Batch Processing Guide

Copy Markdown

This guide covers the batch API for encoding and decoding multiple items in a single NIF call.

When to Use Batch Operations

Batch operations are useful when you need to process many separate strings or binaries:

  • Decoding/encoding rows from a database
  • Processing lists of filenames or paths
  • Converting multiple user inputs
  • Data migration tasks

For streaming a single large file, use EncodingRs.Decoder instead (see the Streaming Guide).

The Problem

Each NIF call has overhead: scheduler context switching, argument marshalling, and result conversion. When processing many small items, this overhead can dominate:

# Inefficient: 1000 NIF calls
items
|> Enum.map(fn {data, encoding} ->
  EncodingRs.decode(data, encoding)
end)

The Solution

Batch operations process all items in a single NIF call, amortizing the dispatch overhead:

# Efficient: 1 NIF call
EncodingRs.decode_batch(items)

Usage

Decoding Multiple Binaries

items = [
  {<<72, 101, 108, 108, 111>>, "windows-1252"},
  {<<0x82, 0xA0>>, "shift_jis"},
  {<<0xC4, 0xE3, 0xBA, 0xC3>>, "gbk"}
]

results = EncodingRs.decode_batch(items)
# => [{:ok, "Hello"}, {:ok, "あ"}, {:ok, "你好"}]

Encoding Multiple Strings

items = [
  {"Hello", "windows-1252"},
  {"あ", "shift_jis"},
  {"你好", "gbk"}
]

results = EncodingRs.encode_batch(items)
# => [{:ok, <<72, 101, 108, 108, 111>>}, {:ok, <<130, 160>>}, {:ok, <<196, 227, 186, 195>>}]

Handling Errors

Results are returned in the same order as input. Check each result individually:

items = [
  {"Hello", "windows-1252"},
  {"Test", "invalid-encoding"},
  {"World", "utf-8"}
]

results = EncodingRs.encode_batch(items)
# => [{:ok, "Hello"}, {:error, :unknown_encoding}, {:ok, "World"}]

# Process results
Enum.zip(items, results)
|> Enum.each(fn {{input, encoding}, result} ->
  case result do
    {:ok, encoded} ->
      IO.puts("Encoded #{inspect(input)} to #{encoding}")
    {:error, reason} ->
      IO.puts("Failed to encode #{inspect(input)}: #{reason}")
  end
end)

Mixed Encodings

Batch operations support different encodings per item:

# Database rows with encoding metadata
rows = [
  %{content: <<...>>, encoding: "shift_jis", id: 1},
  %{content: <<...>>, encoding: "gbk", id: 2},
  %{content: <<...>>, encoding: "windows-1252", id: 3}
]

items = Enum.map(rows, &{&1.content, &1.encoding})
results = EncodingRs.decode_batch(items)

# Combine results back with original data
Enum.zip(rows, results)
|> Enum.map(fn {row, {:ok, decoded}} ->
  Map.put(row, :content_utf8, decoded)
end)

Dirty Scheduler Behavior

Batch operations always use dirty CPU schedulers, regardless of input size or item count.

Rationale

Batch operations are typically used for throughput-focused workloads where:

  1. Total work is significant - Even if individual items are small, processing many items adds up
  2. Predictability matters - Consistent dirty scheduler usage avoids variable latency
  3. Simplicity - No threshold logic to tune or understand

Trade-offs

AspectBatch (always dirty)Single-item (threshold-based)
Small workloadsSlight overhead from dirty schedulerUses normal scheduler
Large workloadsOptimalOptimal
LatencyConsistentVariable based on size
ComplexitySimpleRequires threshold tuning

When This Matters

For most use cases, always using dirty schedulers is the right choice. The overhead is minimal and the behavior is predictable.

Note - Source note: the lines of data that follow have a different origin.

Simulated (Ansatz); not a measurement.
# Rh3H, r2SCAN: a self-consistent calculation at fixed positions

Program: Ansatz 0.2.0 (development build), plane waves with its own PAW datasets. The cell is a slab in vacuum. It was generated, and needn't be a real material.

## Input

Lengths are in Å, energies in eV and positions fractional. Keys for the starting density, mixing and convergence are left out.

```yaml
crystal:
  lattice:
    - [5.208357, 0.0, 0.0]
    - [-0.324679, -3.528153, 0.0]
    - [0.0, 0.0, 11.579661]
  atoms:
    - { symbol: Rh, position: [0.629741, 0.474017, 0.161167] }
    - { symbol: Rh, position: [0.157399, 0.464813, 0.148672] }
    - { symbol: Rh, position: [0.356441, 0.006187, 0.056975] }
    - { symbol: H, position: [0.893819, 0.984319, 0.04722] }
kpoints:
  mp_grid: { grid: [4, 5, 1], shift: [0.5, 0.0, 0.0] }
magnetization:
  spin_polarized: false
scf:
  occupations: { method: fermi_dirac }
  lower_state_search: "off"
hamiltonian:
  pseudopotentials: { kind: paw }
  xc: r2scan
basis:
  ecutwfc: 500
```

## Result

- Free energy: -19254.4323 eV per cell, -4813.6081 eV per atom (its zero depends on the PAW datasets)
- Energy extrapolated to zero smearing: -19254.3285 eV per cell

If you have a latency-sensitive application processing very small batches (< 10 items, each < 1KB), you may see slightly better latency using individual decode/2 or encode/2 calls, which respect the configured dirty threshold.

Known Limitations

No Batch Streaming

The batch API is for one-shot processing of complete binaries only. It does not support stateful streaming decoding where characters may be split across chunk boundaries.

For streaming use cases, use EncodingRs.Decoder which maintains state between chunks. However, each decoder handles a single stream - there is currently no way to batch process chunks from multiple streams in a single NIF call.

If you need to process multiple streams concurrently, create separate EncodingRs.Decoder instances for each stream.

Future Options

The following options may be added in future versions based on user feedback:

  • Batch streaming - Process chunks from multiple decoders in a single NIF call
  • Threshold-based routing - Check total bytes and route to normal/dirty scheduler
  • Item count threshold - Use dirty scheduler only above N items
  • Explicit scheduler choice - decode_batch/2 with options like [scheduler: :normal]

If you have a use case that would benefit from these options, please open an issue.

Performance Tips

  1. Batch similar-sized items - Helps with memory allocation efficiency

  2. Reasonable batch sizes - Batches of 100-10,000 items work well. Extremely large batches (100K+) may cause memory pressure.

  3. Consider chunking very large lists:

    large_list
    |> Enum.chunk_every(1000)
    |> Enum.flat_map(&EncodingRs.decode_batch/1)
  4. Parallel batches - For very large workloads, split across processes:

    items
    |> Enum.chunk_every(1000)
    |> Task.async_stream(&EncodingRs.decode_batch/1, max_concurrency: 4)
    |> Enum.flat_map(fn {:ok, results} -> results end)

Comparison: Batch vs Streaming vs One-Shot

ScenarioBest Approach
Single small binaryEncodingRs.decode/2
Single large fileEncodingRs.Decoder.stream/2
Many separate itemsEncodingRs.decode_batch/1
Network streamEncodingRs.Decoder
Database rowsEncodingRs.decode_batch/1